Currently, the Catholic Church controls the vast majority of Irish primary schools, with limited places allocated to those who are baptised as a matter of preference.
Last night, Archbishop of Dublin Diarmuid Martin said that to baptise a child so they can attend a particular school is an “abuse” of the sacrament.
Martin, speaking at the annual Schools Mass in Dublin’s Pro-Cathedral, said: “Catholic education should be a realistic free choice and possibility for parents who genuinely wish it.”
Baptising children simply to be able to attend a specific school is an abuse of baptism.
Former Minister for Education and current Labour TD Ruairí Quinn spoke this morning of the urgent need for reform in the area on Newstalk Breakfast.
One listener had tweeted the show to say “I’m a sinner who’s baptising my child for education purposes as the alternative is to put my child’s education at risk as the number of non-denominational school places in our area is quite low”.
“I fully sympathise with any parent’s pragmatic decision to do the best for their child,” Quinn said.
They shouldn’t be forced into that position. Baptism trumps everything else if there are more people looking for places than there are places available.
People think that the church is an integrated authority with everyone thinking the same, it isn’t. Diarmuid Martin may be patron of 500 schools but while he can exhort them to do something, he can’t instruct them and that’s the problem.
Quinn says that pragmatic baptism is a “reality of life” in 20% of 4,000 primary and post-primary schools in Ireland.

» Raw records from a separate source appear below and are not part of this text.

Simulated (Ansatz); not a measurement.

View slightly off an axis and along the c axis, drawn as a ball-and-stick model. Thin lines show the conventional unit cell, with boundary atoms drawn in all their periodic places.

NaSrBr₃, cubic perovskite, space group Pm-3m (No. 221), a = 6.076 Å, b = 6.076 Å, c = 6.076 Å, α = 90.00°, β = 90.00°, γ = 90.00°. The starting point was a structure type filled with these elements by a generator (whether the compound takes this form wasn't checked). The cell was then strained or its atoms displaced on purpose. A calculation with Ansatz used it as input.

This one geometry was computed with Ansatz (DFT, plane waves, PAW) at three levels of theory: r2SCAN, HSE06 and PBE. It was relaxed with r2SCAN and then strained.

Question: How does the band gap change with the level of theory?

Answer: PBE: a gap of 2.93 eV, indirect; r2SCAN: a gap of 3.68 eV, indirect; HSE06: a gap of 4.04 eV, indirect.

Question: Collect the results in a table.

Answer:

“The increase in the building of new schools isn’t keeping up with the increase in population across the country,” he said.
He said that a new Schools Admissions Bill which is “ready to take off” will cater for the situation so that schools, while preserving their religious ethos, can make a specific number of places available to those pupils without religious denomination.
“Unfortunately, Catholic authorities don’t have the commitment to provide for pluralism that Archbishop Diarmuid Martin has,” he said.